You're admitting that you don't know how to use a PC, much less the
internet or even the telephone?

Why is it, that don't you exist as a real person?

Give me a good (meaning rational) reason as to why should I bother
talking to such a pagan born-again space-toilet, especially of one
that'll shoot first because of believing in anything that's NASA/Apollo
or as otherwise having been contributed by any other department of
whatever our government manages to get into print?

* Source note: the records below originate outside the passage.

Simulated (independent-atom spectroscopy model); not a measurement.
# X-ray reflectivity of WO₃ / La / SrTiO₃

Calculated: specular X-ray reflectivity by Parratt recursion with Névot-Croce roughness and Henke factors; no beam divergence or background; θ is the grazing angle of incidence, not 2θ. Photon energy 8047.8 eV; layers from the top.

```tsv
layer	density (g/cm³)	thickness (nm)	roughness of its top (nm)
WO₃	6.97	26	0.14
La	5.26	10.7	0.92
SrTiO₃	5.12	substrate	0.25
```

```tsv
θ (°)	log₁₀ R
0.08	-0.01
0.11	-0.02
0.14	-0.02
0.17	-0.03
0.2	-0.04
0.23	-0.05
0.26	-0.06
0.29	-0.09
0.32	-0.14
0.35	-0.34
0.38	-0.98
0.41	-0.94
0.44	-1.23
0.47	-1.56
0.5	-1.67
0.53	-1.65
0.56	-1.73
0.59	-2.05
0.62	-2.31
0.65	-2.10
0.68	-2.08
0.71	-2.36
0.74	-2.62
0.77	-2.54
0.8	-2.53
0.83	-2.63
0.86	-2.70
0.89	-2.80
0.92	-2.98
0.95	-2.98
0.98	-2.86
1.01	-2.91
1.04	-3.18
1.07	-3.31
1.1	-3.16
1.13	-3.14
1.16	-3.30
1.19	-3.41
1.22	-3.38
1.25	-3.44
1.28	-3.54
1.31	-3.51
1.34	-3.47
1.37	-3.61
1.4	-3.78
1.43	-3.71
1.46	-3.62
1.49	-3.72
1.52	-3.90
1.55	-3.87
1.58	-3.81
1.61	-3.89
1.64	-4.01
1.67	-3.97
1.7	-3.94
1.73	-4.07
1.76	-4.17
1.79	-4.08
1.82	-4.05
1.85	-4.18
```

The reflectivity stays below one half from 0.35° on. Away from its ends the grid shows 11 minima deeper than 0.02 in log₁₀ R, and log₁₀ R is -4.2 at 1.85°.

Perhaps if you can manage to get your nose out from between the
butt-cheeks of our resident warlord(GW Bush), as such we can talk. I
have at least a thousand questions, but do you have the answers?
-
Brad Guth


Brad,

1.) I'm really sorry to hear about my death. Was it drawn out, or via
sudden mishap? My wife and cat will need to be notified, that they may
begin mourning. I guess my belief in reincarnation came in handy, as I
was born again.

2.) if you haven't got any proof to back up your claim, you can simpley
admit it, and we can move on. I know how hard it must be for you to
admit that you're almost always wrong.

3.) you really can't keep from thinking of George W. Bush's butt-checks,
can you? Is there something you feel you need to open up about? This is
a pretty open-minded and supportive group, so I feel pretty sure that
they will suport your open declaration of being gay.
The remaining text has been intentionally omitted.